Multimodal regression
GMMs are suitable to modeling multimodal data — data with multiple peaks in their probability density.
Since the same value of input can lead to multiple peaks in the distribution \( p(\vy|\vx) \), we can infer a GMM at each point in the input space.
To enable this, the \( k \)-th Gaussian component at the input \( \vx \) will have the mean \( \vmu_k(\vx) \) and the covariance \( \mSigma_k(\vx) \).
Thus, the conditional distribution \( p(\vy|\vx) \) using such a GMM is
\begin{equation}
p(\vy|\vx) = \sum_{k=1}^K P(c=k | \vx) \Gauss(\vy;\vmu_k(\vx),\mSigma_k(\vx))
\label{eqn:mdn-pdf}
\end{equation}
Note that each input example \( \vx \) has its own custom GMM, since the GMM is conditional on the input.

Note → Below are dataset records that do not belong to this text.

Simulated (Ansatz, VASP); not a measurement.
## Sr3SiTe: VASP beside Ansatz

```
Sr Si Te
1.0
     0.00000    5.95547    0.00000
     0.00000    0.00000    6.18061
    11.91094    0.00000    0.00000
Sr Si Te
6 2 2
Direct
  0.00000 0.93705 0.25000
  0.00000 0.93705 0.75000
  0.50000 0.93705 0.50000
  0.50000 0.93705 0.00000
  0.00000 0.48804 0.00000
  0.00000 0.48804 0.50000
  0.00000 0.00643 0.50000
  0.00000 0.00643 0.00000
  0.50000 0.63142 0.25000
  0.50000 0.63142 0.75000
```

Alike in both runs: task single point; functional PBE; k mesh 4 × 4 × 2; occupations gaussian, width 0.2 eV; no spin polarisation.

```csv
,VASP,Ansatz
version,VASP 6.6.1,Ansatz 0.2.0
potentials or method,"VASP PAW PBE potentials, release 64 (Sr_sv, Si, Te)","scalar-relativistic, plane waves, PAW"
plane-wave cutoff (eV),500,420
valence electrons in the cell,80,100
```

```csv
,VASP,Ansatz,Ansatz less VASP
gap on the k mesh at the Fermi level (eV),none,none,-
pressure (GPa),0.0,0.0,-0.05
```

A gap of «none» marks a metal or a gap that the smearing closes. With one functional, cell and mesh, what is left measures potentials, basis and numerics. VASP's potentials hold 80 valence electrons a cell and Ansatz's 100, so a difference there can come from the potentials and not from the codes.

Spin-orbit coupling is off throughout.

To compute the conditional distribution in Equation \eqref{eqn:mdn-pdf}, we clearly need three quantities — \( p(c=k|\vx),~ \vmu_k(\vx),~ \mSigma_k(\vx) \) for all mixture components \( k = 1, \ldots, K \).
Mixture density networks provide as outputs these quantities to support the calculation of the conditional distribution.